In June, Policy Leaders Fellows convened for CSaP’s 38th Policy Leaders Fellows day on the theme ‘Reducing serious violence and understanding what it means to feel "safer"’. Professor Manuel Eisner gave a talk on the key challenges and policy priorities for achieving the government’s Safer Streets Mission.
Professor Eisner opened by outlining how Labour's ambitious Safer Streets Mission fits into a wider agenda of setting long-term policy goals. Such goals are essential to support strategic leadership, but they also come with challenges. For example, some goals such as seeking to ‘restore confidence in the police and criminal justice system’ have a subjective element, and it is unclear how we might achieve them. Also, the strength of the evidence-base for the proposed interventions varies. Increasing police staffing has been shown to be particularly effective in reducing violent street crime in particular. However, for measures such as introducing specialist courts to handle rape cases, the evidence is currently less unequivocal.
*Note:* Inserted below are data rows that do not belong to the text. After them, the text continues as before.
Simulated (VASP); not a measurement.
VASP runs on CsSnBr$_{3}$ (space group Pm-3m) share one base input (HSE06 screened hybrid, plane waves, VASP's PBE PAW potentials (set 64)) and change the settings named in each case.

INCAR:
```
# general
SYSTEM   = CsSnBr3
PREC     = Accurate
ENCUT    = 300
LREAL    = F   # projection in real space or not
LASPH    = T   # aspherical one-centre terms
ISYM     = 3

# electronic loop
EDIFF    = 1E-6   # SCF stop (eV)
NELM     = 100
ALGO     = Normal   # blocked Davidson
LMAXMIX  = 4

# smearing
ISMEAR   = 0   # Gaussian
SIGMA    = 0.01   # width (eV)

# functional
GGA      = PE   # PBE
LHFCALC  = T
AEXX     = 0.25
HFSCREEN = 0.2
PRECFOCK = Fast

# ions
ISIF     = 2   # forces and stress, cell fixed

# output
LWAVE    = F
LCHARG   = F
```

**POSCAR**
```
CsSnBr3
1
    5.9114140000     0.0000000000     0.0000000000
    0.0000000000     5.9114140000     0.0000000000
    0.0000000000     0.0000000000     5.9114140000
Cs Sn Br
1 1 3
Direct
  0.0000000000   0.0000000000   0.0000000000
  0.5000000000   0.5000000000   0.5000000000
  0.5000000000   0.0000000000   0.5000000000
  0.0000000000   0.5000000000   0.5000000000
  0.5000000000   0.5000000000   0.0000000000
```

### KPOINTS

A further challenge highlighted was a ‘knowledge gap’ in how to reduce violence. Most of the scientific evidence base that informs policy-making comes from randomised controlled trials, where clearly defined interventions are delivered to high standards. However, much less is known about the complex processes that lead to a decline of violence in entire cities or societies, and how governments can take measures that support such population-wide change.
Trends in violence rates
The talk next explored why population-wide declines in violence happen, and what governments can do to make these declines happen. Using the example of violence reduction in the UK, data was shown on how violent victimisation and domestic burglaries have declined consistently since 1998, and homicide rates have declined across all four UK nations from 1998 before reaching a plateau in 2013.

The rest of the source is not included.